In this issue we are discussing if we should reduce the buffer limit for Rustls streams from the default 64kb to 16kb.
I am using Apple Instruments to profile if there actually is a performance improvement when reducing it to 16kb. I have used Blackfire to profile PHP projects before, but I am not sure how to analyze these profiling runs for Rust projects.
What I did was a cargo build --release multiple times for both a buffer of 64kb and 16kb. Then I did multiple runs in Apple Instruments.
Profiling is for finding the cause of poor performance. When you have two implementations and you want to pick one that performs better, you need to do benchmarking, not profiling.
Thanks for your reply, I tried benchmarking using criterion and cargo bench. But the results are still hard to interpret. Running the same benchmark multiple times (without change in buffer size) yields results from 150ms runtime to 350ms runtime.

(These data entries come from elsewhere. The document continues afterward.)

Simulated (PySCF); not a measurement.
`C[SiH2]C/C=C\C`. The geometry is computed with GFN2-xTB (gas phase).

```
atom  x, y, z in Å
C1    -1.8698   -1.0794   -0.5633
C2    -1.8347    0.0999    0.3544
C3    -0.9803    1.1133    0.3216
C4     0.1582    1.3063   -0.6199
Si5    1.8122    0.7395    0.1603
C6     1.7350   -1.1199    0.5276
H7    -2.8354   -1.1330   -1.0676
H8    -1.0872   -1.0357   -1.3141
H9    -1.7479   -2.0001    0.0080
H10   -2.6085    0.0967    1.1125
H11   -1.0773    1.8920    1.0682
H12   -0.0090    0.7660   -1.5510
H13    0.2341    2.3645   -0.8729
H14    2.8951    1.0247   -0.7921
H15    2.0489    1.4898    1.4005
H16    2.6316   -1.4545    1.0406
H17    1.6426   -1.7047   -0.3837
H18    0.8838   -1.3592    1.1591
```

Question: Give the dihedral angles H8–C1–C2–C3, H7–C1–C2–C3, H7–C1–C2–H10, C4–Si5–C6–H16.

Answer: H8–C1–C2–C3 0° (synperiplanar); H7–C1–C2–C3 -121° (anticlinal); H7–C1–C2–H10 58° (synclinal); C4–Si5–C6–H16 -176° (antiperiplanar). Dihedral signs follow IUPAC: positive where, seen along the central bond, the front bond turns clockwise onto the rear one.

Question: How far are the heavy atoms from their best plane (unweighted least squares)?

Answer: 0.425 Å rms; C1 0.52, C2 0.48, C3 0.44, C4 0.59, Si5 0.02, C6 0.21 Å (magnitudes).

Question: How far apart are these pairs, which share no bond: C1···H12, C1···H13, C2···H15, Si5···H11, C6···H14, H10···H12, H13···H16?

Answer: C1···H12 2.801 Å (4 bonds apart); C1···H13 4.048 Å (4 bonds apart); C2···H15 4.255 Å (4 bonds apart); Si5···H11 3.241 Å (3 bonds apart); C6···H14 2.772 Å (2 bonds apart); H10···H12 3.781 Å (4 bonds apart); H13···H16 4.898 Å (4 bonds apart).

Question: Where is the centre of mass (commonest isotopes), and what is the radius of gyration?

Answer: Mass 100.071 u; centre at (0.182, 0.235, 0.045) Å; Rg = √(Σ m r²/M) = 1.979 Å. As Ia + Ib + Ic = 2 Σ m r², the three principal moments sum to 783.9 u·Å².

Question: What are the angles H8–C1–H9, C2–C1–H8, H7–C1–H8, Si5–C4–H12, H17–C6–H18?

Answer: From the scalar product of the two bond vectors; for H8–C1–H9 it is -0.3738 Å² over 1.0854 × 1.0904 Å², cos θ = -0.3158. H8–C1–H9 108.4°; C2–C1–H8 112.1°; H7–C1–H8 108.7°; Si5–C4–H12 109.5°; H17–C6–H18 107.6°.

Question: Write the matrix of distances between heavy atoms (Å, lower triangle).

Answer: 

IG there are too many different components influencing the runtime making it too hard to isolate the performance difference regarding a smaller buffer size.
The difference between 64kb and 16kb probably would be subtle, but how to even detect subtle performance improvements?
You have a science experiment, where the data is noisy. You want to determine whether a change produces a statistically significant result. The general process is to choose an experiment (the benchmark), run the experiment N times with the baseline version and N times with the changed version and calculate how likely it is that you see the results for the changed version by chance. You can do this for example using a T test, where you are looking for a result with a small p value.
The more variance in results from experiment runs (eg. due to a "noisy" environment), the bigger a change will be needed to "prove" a beneficial impact, in the sense that it is sufficiently unlikely to have happened by chance.
As for how to deal with noise, you can:
Try to devise ways to run the code in a "quieter" environment (eg. a system or virtual machine with less activity happening in it). A server running in a well-isolated cloud environment might work. The simplest version of this is to just close all other running programs, especially large ones like Chrome/Electron, Docker etc.
Reduce the scope of the system under test. Often a micro-benchmark is devised which tests just a changed function.
Make the experiment itself more extreme (larger inputs, files etc.) to amplify any differences in behavior
Run the experiment more times to increase your sample size.
There are many reasons for this. In addition to what @robertknight mentioned, your CPU might be running at varying clock frequency depending on how hot it is, or how long the hardware is allowed to run at max turbo. This is especially true on laptops, but even desktops will do this.
When benchmarking, I recommend disabling power saving features but also disabling turbo frequency. How to do this will vary between OSes as well as CPU vendor (e.g. AMD vs Intel). I have some scripts for this on x86-64 Linux, but you mentioned MacOS in your post, and I have no clue about how to do such things there, you would have to do your own research.
(None of that applies to virtual machines of course, if you are CPU bound you really need to do this on real hardware to get useful values.)
How to do this will vary between OSes as well as CPU vendor (e.g. AMD vs Intel). I have some scripts for this on x86-64 Linux, but you mentioned MacOS in your post, and I have no clue about how to do such things there, you would have to do your own research.
On my final Intel Mac I found that variability between benchmark runs was sometimes significant and I don't know of an "easy" way to disable frequency scaling there, certainly not compared to Linux systems. The main mitigations I used were keeping the system generally quiet and allowing for a longer warmup time in benchmarks or collecting more samples.
On my M3 Mac however (5 P cores, 6 E cores) I've found this is much less of a problem, with benchmark runs often being very consistent.